The case for marrying Abraham? Phoebe Maltz Bovy on the new wave of post-feminist personal essays

The clickbaiters are begging to differ with this millennial writer.

Rabbi Tzvi Kushlevsky, 88, of Jerusalem, recently had his first baby. I say “had” but it certainly wasn’t Kushlevsky doing the childbearing itself. (No post-natal spin class at the JCC for him!)

Rather, it was his wife, whom the Jerusalem Post estimates at “approximately 56 years old.” A slip of a thing. It’s all relative.
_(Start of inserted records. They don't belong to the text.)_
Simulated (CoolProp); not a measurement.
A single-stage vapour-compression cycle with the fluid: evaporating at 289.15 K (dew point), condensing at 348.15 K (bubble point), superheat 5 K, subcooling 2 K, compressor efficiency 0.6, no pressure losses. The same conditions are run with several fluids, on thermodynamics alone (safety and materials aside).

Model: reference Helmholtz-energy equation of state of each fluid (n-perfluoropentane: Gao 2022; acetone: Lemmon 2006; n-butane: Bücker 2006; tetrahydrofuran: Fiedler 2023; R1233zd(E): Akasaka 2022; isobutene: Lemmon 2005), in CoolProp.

Well, it turns out age-gap relationships are having a similar moment in the secular world:

Given that mainstream feminist or feminism-sympathetic media has for nearly a decade been encouraging women to ponder whether there might be the teensiest of power imbalances in their romantic relationships with men, and to do what they could to squash those (or better yet, transcend the need for a boyfriend entirely), this was… well, it was something different.

Christie rejects the idea of a marriage of “partners” in favour of something more… Professor Henry Higgins: “My husband isn’t my partner. He’s my mentor, my lover, and, only in certain contexts, my friend. I’ll never forget it, how he showed me around our first place like he was introducing me to myself: This is the wine you’ll drink, where you’ll keep your clothes, we vacation here, this is the other language we’ll speak, you’ll learn it, and I did.”

It’s good to be happy with your own life choices. It’s something else to think they ought to be held up as a model for others. As in, I could write an essay about why it is objectively correct to marry a man just under a week older than you are. But I don’t see this as a generally applicable fact. It just… is.

That Christie’s husband is a mere ten years her senior is, yes, a funny detail. Is it really that dramatic to be 23 and marrying a 33-year-old, particularly if the wife, at least, is from a conservative Catholic household? (No, Christie, whose last name is Christie, is not Jewish.)

Christie describes being an undergrad prowling for grad students, as if this is the most subversive thing in the world, when university students date one another all the time. The realm of Anna Nicole Smith this is not. She holds forth at length about her own youthful allure: “I had high breasts, most of my eggs, plausible deniability when it came to purity, a flush ponytail, a pep in my step that had yet to run out.” I see why this would hold her back if auditioning for a Golden Girls reboot but what did this do for her in her own life? Her competition in the dating market she’d plopped herself into was, what, 25-year-old female grad students? (Christie herself is now 27.) What she was observing wasn’t the scandalous tendency of older men to like younger women, but the student scene at a university, where everybody’s young and winding up at some of the same parties.

(Do the youths still have parties? We did. Good fun.)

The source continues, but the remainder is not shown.